SAN FRANCISCO — Corporate blogging reached a tipping point in 2005, when one poll found
that 55 percent of companies had blogging initiatives. Business blogs remain the cornerstone of companies’ social media efforts, according to panelists at the Ad-Tech Conference, held this week in San Francisco. But it’s getting competition from an unlikely and unglamorous source: the call center.
Beth Thomas-Kim, director of consumer services for Nestle USA, pointed out that a telephone call is a true person-to-person interaction. In order to enable call center reps to listen and respond to customers, Nestle has removed its “handle time”
requirements. “You don’t have to teach empathy, but you have to let it flower,” she told the audience.

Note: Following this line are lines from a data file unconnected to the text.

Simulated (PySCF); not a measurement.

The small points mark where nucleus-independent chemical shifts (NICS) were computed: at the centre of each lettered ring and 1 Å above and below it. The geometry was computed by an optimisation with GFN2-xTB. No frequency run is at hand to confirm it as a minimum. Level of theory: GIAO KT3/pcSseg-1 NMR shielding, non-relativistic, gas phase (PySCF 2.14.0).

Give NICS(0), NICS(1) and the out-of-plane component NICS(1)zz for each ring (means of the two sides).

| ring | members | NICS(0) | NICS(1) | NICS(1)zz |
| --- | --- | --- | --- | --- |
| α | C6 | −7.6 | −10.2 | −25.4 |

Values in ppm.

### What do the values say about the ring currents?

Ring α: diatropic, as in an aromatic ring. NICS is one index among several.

Within the call centers of Levi Strauss & Co. call centers, instead of incentives to complete as many calls as possible, reps are rewarded for the number of thank-you notes they send to callers, according to Tom Asher, head of consumer relations for North America. ”
As Web use grows, call center traffic is shrinking — and this could be an opportunity to rethink it as part of the greater social media effort, Thomas-Kim said. Pointing out that blogs are still an inbound communication channel, she added, “The walls need to be blown out from the call center,” she said. “We need to migrate outside our own world and talk to consumers where they are.”
None of the companies on the panel seemed to be doing this yet.
Asher explained, “There were communities we weren’t aware of, like a community on a car site about how to wash and fit your 501 jeans.
Should we engage with them? We’re not sure if we need to create the communities or dive in and interact with existing ones.” Asher thinks Levis needs to go out into extant communities, but the company as a whole hasn’t made that decision. “It’s tough to get everyone in your company and brand to get aligned,” he added.
Meanwhile, it’s not totally clear whether interacting with consumers via social media is marketing, public relations or some new entity entirely.
When Sony Electronics started a company blog, it wrestled with which part of the company should manage it. Sony finally placed it within corporate communications, according to Rick Clancy, senior vice president of corporate communications. Nestle and Levi Strauss’
efforts were located in consumer relations; and panelist Todd Cunningham is a senior vice president of brand strategy and planning for MTV Networks.
Jordan Warren, president of the San Francisco office of Agency.com, advised companies to create their own forums for discussion. ” If you don’t provide a venue for consumers to talk about your brand, they’ll do it themselves,” he said.
What the panelists agreed on was that the definition of a brand has irrevocably changed thanks to social media. Warren defined a brand as “what’s in the consumer’s mind. It’s composed of lots of voices — and not always coming from the company.”
Added Asher, “We’re just now realizing that the brand always has been owned by consumers — and they’re going to control what it is.”